Context
PulseChat, a consumer messaging app, is testing a new feature called Quick Reactions that lets users respond to messages with one-tap animated reactions. Product leadership wants to know whether the feature creates durable engagement or just a short-lived novelty spike.
Hypothesis Seed
The team believes Quick Reactions will increase meaningful conversation engagement by making lightweight responses easier. However, they are explicitly worried that users may overuse the feature in the first few days because it is new and visually salient, with the effect fading after novelty wears off.
Constraints
- Eligible traffic: 240,000 daily active users per day
- 80% of DAU are eligible for the experiment after app-version filtering
- Maximum decision window: 21 days
- Randomization must be user-level because the feature is persistent in the UI
- A false positive is costly: shipping a novelty-only feature adds long-term UI clutter and engineering maintenance
- A false negative is acceptable if the true lift is very small
- The team wants at least 80% power at a 5% significance level
Task
- Define the null and alternative hypotheses, making clear how you will distinguish a novelty effect from a durable treatment effect.
- Choose a primary metric, 2-4 guardrails, and at least one secondary metric. State the baseline and an explicit MDE.
- Calculate the required sample size and show whether the experiment can be completed within 21 days given available traffic.

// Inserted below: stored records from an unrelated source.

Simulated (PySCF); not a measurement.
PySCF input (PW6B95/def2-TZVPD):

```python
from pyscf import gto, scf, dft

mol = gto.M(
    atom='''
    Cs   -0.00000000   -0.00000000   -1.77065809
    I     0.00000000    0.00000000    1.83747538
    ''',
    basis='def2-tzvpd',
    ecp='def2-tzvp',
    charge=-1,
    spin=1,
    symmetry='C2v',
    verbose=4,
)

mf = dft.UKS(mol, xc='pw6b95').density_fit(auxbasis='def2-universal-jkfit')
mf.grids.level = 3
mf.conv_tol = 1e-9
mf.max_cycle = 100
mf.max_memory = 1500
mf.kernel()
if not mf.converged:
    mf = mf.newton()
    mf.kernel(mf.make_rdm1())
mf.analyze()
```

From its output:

- Propose the experiment design: unit of randomization, allocation, duration, and any stratification. Explain how your design helps detect novelty effects rather than just average lift.
- Pre-register the analysis plan, including the statistical test, peeking policy, multiple-comparison policy, and how you will make the final ship / don’t-ship decision if week 1 is positive but week 3 is flat or negative.
Be concrete: use real numbers, not placeholders. Your answer should explicitly address novelty effects as a first-class risk, not just mention them in passing.